Needless to say, this is a prolonged exit scam. And a bad one at that, because it predicts no adversaries. As soon as multiple oracle projects start doing the same, the whole thing turns into a race to the bottom. Having built up a warchest of funds doesn’t really help here, as the competition is an unlimited number of latecomer projects that throw around IOUs for tokens that aren’t in circulation or don’t even exist yet.

You may think that I will say “OEV solves this”, but that’s not the case. Yes, it enables API3 to have a viable business model, but this doesn’t stop other oracle projects from recycling the old plan with a twist:

  • Spend funds to washtrade OEV
  • Use OEV volume to shill the token
  • Dump the overvalued token

Here, OEV washtrading refers to OEV extraction activity that has no net positive effect on the oracle project tokenomics. What makes OEV washtrading viable is that profitability is easy to fake when the oracle project governance is centralized and the balance sheet is private. If the general public doesn’t know that you’re spending $200 to create $100 of OEV revenue, you can sell them on the idea that your oracle project is hugely profitable and they should buy the token.

So what can we do in a situation where moats don’t exist and all relevant sides will eventually be ground down to zero? My answer is the same since our whitepaper. Moats can be built, but they require relinquishing the middleman status of the oracle project. Since this is a hard pill to swallow, oracle projects prefer to bet on that no one else will manage to build moats either. A good example of this is how our first-party oracle narrative has been received. Chainlink doubled down on third-party oracles, while Pyth decided to claim their third-party node operators to be first-party. Both of these responses are favorable, as they indicate that we can run the race to disintermediation alone — finishing it will be enough to win.

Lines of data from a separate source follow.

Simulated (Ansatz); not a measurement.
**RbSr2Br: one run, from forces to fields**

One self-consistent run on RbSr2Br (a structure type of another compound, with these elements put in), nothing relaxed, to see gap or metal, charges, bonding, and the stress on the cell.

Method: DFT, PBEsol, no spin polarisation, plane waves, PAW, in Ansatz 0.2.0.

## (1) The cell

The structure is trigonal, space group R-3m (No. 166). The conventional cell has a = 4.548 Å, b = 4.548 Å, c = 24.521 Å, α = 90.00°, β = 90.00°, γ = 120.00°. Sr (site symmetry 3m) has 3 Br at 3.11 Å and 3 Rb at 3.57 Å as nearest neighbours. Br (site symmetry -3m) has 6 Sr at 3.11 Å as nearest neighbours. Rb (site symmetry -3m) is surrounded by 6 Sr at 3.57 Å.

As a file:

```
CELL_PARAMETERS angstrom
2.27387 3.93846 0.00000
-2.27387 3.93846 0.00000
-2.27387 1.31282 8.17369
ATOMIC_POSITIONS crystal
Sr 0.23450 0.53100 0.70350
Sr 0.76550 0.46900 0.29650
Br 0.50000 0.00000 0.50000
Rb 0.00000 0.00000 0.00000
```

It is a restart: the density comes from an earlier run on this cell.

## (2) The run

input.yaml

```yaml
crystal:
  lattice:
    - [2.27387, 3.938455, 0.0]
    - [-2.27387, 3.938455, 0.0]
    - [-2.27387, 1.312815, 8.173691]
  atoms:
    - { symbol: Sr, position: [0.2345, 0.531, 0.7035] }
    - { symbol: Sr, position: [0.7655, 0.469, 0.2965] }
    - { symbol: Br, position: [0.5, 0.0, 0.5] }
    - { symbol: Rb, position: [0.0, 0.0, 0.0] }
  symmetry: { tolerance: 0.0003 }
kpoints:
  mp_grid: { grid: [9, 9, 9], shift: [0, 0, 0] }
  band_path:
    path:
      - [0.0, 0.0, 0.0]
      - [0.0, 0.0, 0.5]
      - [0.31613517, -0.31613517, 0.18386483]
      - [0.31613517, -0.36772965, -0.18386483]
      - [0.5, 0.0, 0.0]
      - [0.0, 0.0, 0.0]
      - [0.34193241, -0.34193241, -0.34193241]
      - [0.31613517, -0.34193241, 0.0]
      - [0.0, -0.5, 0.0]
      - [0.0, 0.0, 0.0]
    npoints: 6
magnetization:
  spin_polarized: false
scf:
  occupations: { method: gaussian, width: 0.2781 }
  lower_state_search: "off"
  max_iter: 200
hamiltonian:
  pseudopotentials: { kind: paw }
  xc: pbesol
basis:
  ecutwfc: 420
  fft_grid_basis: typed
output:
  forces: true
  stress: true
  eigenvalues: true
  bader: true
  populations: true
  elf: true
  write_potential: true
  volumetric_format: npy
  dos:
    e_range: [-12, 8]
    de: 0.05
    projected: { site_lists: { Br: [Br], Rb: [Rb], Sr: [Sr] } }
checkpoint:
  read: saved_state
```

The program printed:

Let’s dig deeper into strategic parties in the context of OEV. Who are they? The easiest way to tell them apart is their ability to bring the roof down simply by walking away. Let’s start with an easy one: Can a validator of a decentralized network do that? No, because by definition, their lack of participation wouldn’t have a noticeable effect. What about the chain team, or a centralized sequencer? Nowadays, it’s largely understood that chains have to behave identically to take advantage of the ever-growing benefits of existing ecosystems. Any novel features have to be behaviorally transparent or optional. As a side effect, any attempt to disrupt OEV extraction activity on a chain would face a significant challenge: strategic parties could migrate seamlessly to an equivalent chain.

The OEV auction platform must be open to everyone in a permissionless way to maximize (non-washtraded) OEV extraction. A side effect of this is that searchers remain pseudonymous. This allows them to follow the strategic parties wherever they go, unfettered by any attempt to stop them (an oracle project trying to lock searchers down with exclusivity contracts comes to mind). Therefore, a profitable searcher is not a strategic party (and an unprofitable searcher is a washtrader, and thus is of no concern to us).

First-party oracles still have as much unrealized potential (for bringing the roof down) as the day the term was coined for our whitepaper. On the flip side, oracle projects enlist third-party oracles in the hundreds specifically to obscure their total reliance on API providers. Under these circumstances, an oracle is a strategic party to the degree that they’re willing and able to exercise their rights of first-partyness.

Finally, there is the most elusive of them all, the dApps. We have already announced that we will kick back the OEV auction proceeds to the dApps. This is not only because it’s the right thing to do, but also because the dApps are the party with the most strategic position. After all, a dApp stops using API3, and the respective OEV proceeds go to zero. It is then implied that we should specifically think about who can make or break the API3 integration. Can an individual user of the dApp affect if the dApp uses API3? Maybe — if they provide enough liquidity. What about the community? Again, maybe, if they’re convincing enough. Same issue with the team, maybe they are a democratic collective, or maybe they are puppeteered by a VC. Ultimately, our entire business development effort can be boiled down to this: accurately modeling the strategic decision-making mechanism of the dApp and working that.

In conclusion, this is a proposal to systematically focus on the strategic parties to build and enforce a moat. This needs to be done with such transparency that it can scale up to the magnitude of our TVS while keeping API3 tokenomics crystal clear. Furthermore, the method needs to be of laser precision to enable us to overpower oracle projects that are willing to burn their treasuries in competition, all the while yielding a significant tokenomic benefit to API3.

We’re at a point where API3 has all kinds of good things going for it with its TVS increasing at an unprecedented rate and OEV being launched with every other oracle project scrambling to imitate. However, we’re eventually bound for the same downward spiral as the other oracle projects if we follow their footsteps. Therefore, at a time that elicits our timidness, I advise ferocity to be the direction of API3.